In the 1990s, the reform of education in Central Asia occurred at different rates. Although the Central Asian republics had similar problems at the time of the collapse of the Soviet Union, they began to address them depending on the degree of influence of global trends.

For example, Kazakhstan signed the Bologna Declaration and joined the European Higher Education Area in 2010, while Turkmenistan switched to two-stage higher education under the “Bachelor’s – Master’s” system only in 2013.

Some started organizing English-language curricula at their universities as soon as the early 1990s, such as Kazakhstan’s KIMEP University or the University of Central Asia in Kyrgyzstan. Uzbekistan, on the other hand, only came around to the idea of the need for English-language education in the noughties.

In the 2000s, universities established jointly with foreign partners, such as the Kyrgyz-Russian Slavic University and the Kazakh-British Technical University, began to open in the region. Uzbekistan was again somewhat late to the trend, first opening the International Westminster University (a branch of the University of London) and a branch of Turin Polytechnic University. In 2014, the first university established jointly with foreign partners from South Korea – Inha University, specializing in the training of IT specialists – appeared.

Kazakhstan, Kyrgyzstan, and Uzbekistan are currently implementing reforms in the recognition of diplomas and attracting foreign employees and students, while Tajikistan and Turkmenistan are experiencing problems of a different nature related to low levels of enrollment in higher education.

 

Kazakhstan

Kazakhstan has been the most successful nation in reforming higher education. Degrees have been reduced to four years, and the Unified National Testing (UNT) and credit system of education appeared, creating favorable conditions for accession to the Bologna Process in 2010. By 2016, almost every second Kazakhstani was studying at a higher education institution.

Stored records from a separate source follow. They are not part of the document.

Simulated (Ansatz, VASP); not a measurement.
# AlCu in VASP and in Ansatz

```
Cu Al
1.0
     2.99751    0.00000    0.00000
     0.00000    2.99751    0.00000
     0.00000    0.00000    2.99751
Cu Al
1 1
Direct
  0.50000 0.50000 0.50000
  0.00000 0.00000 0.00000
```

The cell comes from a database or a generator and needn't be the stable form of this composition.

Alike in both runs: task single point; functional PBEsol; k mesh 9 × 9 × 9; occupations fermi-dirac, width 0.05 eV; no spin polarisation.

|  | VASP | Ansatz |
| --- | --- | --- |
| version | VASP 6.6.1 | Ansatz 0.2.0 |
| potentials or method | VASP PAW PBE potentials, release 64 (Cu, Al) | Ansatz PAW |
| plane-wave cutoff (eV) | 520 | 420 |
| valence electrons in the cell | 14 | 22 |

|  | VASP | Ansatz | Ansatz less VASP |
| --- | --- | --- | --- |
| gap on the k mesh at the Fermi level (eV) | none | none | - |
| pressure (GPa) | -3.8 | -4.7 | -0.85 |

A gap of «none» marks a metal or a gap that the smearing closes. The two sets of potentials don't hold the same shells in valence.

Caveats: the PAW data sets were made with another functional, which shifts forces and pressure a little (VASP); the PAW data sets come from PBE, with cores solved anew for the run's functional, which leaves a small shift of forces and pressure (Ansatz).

Now, Kazakhstan has more than 120 universities. There are more than 600,000 students, and about 40% of Kazakhstanis are certified specialists.

Kazakhstan’s supremacy in this arena is confirmed by international rankings. For example, the international organization, Times Higher Education included four Kazakhstani universities in its rating for 2024: the Eurasian National University named after L.N. Gumilev; Satpayev University; the Kazakh National University named after Al-Farabi; Nazarbayev University (NU). Participating in these rankings for the first time, the latter was recognized as the best in Central Asia. NU is the first university of its kind in the region, where the educational process is built on the model of an American university, combining teaching and research.

 

Uzbekistan

Serious reforms in higher education only became of concern in Tashkent in 2017. Since then, the country has managed to make significant progress. In 2017, Uzbekistan had 79 universities with 140,000 students, but by 2023 the number of universities in the country had almost tripled to 210. The number of students has now passed a million.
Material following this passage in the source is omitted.